If you’re revamping collaborative spaces, make sure they fit employees’ needs by considering these tips.
- Durable materials are important for spaces in commercial interiors that will be used throughout the day, says David Chason, Partner of commercial design firm AEI U.S. Studio.
- Vary sizes and furnishings for meeting spaces. More options fit more needs.
- Location is crucial. Collaborative spaces should be close to individual work areas so colleagues can duck in quickly and easily, but not so close that collaborators disrupt people who are engaged in focus work.
“The amount and quality of light that people need is very important, which is why WELL and LEED certification require that everybody has access to natural light throughout the day. Make sure people have access to windows and views,” says Juliana Fernandez, Founding Partner of AEI.

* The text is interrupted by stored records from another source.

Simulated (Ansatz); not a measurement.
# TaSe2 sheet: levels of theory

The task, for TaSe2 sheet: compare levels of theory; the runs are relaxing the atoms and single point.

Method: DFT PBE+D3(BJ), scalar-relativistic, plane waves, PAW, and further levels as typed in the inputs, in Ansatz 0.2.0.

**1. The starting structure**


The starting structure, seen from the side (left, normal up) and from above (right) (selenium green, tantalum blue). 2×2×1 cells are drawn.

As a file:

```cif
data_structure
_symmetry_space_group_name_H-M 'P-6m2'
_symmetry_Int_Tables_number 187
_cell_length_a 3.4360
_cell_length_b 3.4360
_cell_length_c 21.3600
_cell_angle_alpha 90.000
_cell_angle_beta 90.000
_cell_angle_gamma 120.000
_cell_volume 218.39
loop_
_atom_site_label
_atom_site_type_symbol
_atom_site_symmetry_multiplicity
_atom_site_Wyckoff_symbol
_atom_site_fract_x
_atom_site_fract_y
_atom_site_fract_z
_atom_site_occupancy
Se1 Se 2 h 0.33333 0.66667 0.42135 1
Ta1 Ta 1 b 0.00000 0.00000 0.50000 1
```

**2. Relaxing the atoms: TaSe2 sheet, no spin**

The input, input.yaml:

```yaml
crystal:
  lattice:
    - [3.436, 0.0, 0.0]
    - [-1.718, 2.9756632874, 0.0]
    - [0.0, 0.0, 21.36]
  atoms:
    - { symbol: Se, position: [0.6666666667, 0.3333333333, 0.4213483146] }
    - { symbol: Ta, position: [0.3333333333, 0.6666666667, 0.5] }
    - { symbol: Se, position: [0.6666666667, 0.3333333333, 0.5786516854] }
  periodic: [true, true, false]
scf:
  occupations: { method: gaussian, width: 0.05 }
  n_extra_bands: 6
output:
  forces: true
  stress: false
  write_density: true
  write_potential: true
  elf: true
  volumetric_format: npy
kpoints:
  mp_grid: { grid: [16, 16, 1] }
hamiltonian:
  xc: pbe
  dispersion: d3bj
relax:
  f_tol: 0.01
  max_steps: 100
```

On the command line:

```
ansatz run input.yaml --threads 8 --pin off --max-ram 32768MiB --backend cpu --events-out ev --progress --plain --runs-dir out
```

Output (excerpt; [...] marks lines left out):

Allowing natural light into the building and using lights that are even and appear natural were critical to improving the featured commercial interiors. The following tips can help you follow suit.
- The building perimeter can be your ally if you configure commercial interiors properly. Avoiding light-trapping walls will let natural light enter the rest of the facility.
- Bright walls in commercial interiors reflect light into spaces, allowing you to maximize the usefulness of available daylight.
- Mitigate daylighting glare with films, shades or other options for improved productivity and reduced distraction.
- Glass fronts throughout the interior of the building allow you to divide the floor space into offices and conference rooms while still letting in natural light.
- Even lighting also helps productivity. “I see a lot of office space where the lighting quality is poor, and it leads to eyestrain, headaches and distraction. A good lighting system makes an office feel better and function better,” explains Dan Perruzzi, Principal and Senior Partner at Margulies Perruzzi Architects.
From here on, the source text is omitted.